Posted by jofjonesboro
1/25/2009  4:30:00 AM
There is no reason for us to continue our endless dispute about the quaity - or lack thereof- of pro/am competition as a means of development by stepping on other folks' threads. Let them enjoy their threads without having to scroll past page after page of our disagreement.

You have made the claim that some amateurs have made great improvements as amateur competitors through the use of pro/am competition.

Very well. Please provide us with some examples, which should name the competitors, the pros, and the competitions whose results validate this "improvement."

We already have testimony on this board from others about the improvements they have enjoyed after finding an amateur partner.

You may well point to kaiara's response in the "Amateur Complaints" thread. Please pay careful attention to what she actually says.

anymouse, I agree very much with the balance of your post. I am finding that time spent with a good professional brings me up in skills; but that dancing with my own partner develops those skills so that I can hold on to them even with different partners.

In other words, she is introduced to the skills by a pro (which she should be) but actally masters those skills with her amateur partner. This scenario is really no different from the training path which I recommend.

So, please, give us those examples. They should, of course, be verifiable.
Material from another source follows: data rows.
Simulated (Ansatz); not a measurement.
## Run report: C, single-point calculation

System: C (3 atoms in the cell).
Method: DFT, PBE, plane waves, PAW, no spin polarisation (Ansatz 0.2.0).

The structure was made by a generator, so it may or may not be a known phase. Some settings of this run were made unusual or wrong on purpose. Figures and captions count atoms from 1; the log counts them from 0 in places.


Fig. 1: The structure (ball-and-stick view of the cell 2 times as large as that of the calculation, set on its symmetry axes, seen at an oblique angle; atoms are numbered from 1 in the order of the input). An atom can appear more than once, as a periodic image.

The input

And while you're at it, why don't you tell us whether or not you have or have had an amateur partner? On all of the dance message boards which I've read, I've never seen any posters who are unwilling to share the details of their experiences except you. After all, those details help other readers understand the information that the posters may give.

Also, if any other amateur competitors reading this thread have greatly improved their amateur competition performances through pro/am competition then I hope that they will tell us their story.

Looking forward to those examples.

And BTW, your final responses in that other thread are bullsh*t. I expect that we will revisit them in this thread.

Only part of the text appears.